This is a pretty interesting article, written almost a year before the big blow-up over Rev. Wright. Only one thing particularly stood out to me as something I wanted to comment on, and it again gets to the divide between conservative and liberal Christianity. Obama apparently earlier wrote that he wasn’t sure what existed before the Big Bang, and he’s got his doubts about the afterlife. This leaves me very confused. This is simply not what I understand to be Christianity. Does that brand of “Christianity” include a God that exists for a finite period of time? A God who was somehow created, or perhaps Himself resulted from the Big Bang, the great un-caused effect? What salvation does a person who writes such things believes he received? Just an earthly salvation in some sense? Then salvation from what, and for what, and to what end? To me this just turns God into a big imaginary teddy bear or something, nice to cuddle when you’re feeling down but otherwise of no great or lasting consequence.

He also wrote (speaking of the time before he says he became a Christian) that he didn’t want a salvation “too easily won,” by which I assume he means won by him. (If he’s truly come to Christ, maybe he wouldn’t put it that way now — maybe he now understands that salvation isn’t something we can “win”.)

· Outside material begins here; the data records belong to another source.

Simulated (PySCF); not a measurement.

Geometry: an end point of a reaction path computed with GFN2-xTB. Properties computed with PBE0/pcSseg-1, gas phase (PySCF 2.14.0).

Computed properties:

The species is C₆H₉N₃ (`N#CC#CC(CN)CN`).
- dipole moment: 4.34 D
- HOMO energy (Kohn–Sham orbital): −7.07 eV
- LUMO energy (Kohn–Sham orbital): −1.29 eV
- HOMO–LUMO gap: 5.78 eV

Anyway, this is a Christianity that doesn’t seem to share a lot in common with what I understand the term to encompass in its basics. I’ve never been able to really grasp the mindset of liberal Christianity, the ability to dismiss large swaths of Scripture as outmoded or allegorical while clinging to other parts as true and life-changing. It is also interesting that Obama (with Jim Wallis) was interested in pursuing some kind of “liberal Christian coalition.” I may be just blinded by my own worldview here, but I can’t imagine such a coalition ever succeeding. The “Christian coalition,” to the extent that it still really exists, had a pretty clearly defined point of unity, drawn from a conservative reading of Scripture. Liberal Christians, because they are much more open to different beliefs…I’m just not sure they have a sufficient degree of unity around the “Christian” part. Not to mention they (generally at least — I hate to lump so many disparate people into that ubiquitous “they”) believe other faiths are equally valid…so what is there to coalesce around? At the end of the day isn’t it really only the political beliefs + Jesus was a nice guy (possibly even the Son of God…though he may not have existed before the Big Bang and may not actually be preparing a room for us in heaven) who cared about the poor?

I really would like to understand this better from the viewpoint of liberal Christians. Not that I’m looking to change my own viewpoint, but understanding another’s views (again, generally speaking!) is a Good Thing.